ANOTHER day, yet another manifestation of Project Fear Mark 2, the alleged economic meltdown if the UK were to leave the EU with ‘no deal’. This time it is the Office of Budget Responsibility (OBR), a fine institution for which I have a great deal of respect. But, alas, it has allowed itself, willingly or otherwise, to be dragged into the quagmire.
There is, of course, a concerted campaign against the prospect of a ‘no deal’ Brexit. But, as many of us have attempted to point out over the months, we would not be descending into lawless chaos if there were ‘no deal’. We would be trading under the tried and tested rules of the World Trade Organisation (WTO). Furthermore, over half of our exports currently go to non-EU countries, most of which do not have trade agreements with the EU. In addition, our non-EU exports are growing significantly faster than our EU exports, suggesting the benefits of ‘frictionless’ trade, and the glories of Customs Union and the Single Market, are grossly exaggerated for political reasons.

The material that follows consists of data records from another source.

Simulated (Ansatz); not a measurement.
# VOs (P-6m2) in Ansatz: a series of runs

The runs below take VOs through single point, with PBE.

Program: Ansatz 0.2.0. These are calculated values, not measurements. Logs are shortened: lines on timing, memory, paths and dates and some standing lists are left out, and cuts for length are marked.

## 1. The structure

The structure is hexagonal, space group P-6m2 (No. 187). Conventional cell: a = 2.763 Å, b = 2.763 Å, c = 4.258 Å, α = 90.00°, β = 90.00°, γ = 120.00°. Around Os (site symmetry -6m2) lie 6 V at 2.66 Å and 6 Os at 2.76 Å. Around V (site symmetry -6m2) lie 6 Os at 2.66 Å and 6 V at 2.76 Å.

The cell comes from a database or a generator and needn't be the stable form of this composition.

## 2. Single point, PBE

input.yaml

In addition, the European Commission has made wide-ranging contingency plans for a ‘no deal’ Brexit and we are reliably informed by Sir Mark Sedwill, the Cabinet Secretary, that the UK government is in ‘pretty good shape’ to cope. Granted, there will be some disruption on leaving under such circumstances; that is only to be expected as businesses adjust to a new world, but chaos and significant economic damage – surely not.
However, attempts at balanced debate have not stopped the voices of doom. I discussed the Government’s forecasts and the Bank of England’s scenarios, both released in November 2018, which were, frankly, rather absurd, in a recent piece for Conservative Woman. So I will not dwell on them further here. But what I find so bizarre about the current debate is that many of the key players involved in Project Fear Mark 1 ahead of the 2016 referendum are uttering similar apocalyptic horrors in Project Fear Mark 2. Has the Treasury, for example, no shame that its ‘recession’ threat back in May 2016 has been comprehensively proved wrong by subsequent events? Or perhaps it does not care.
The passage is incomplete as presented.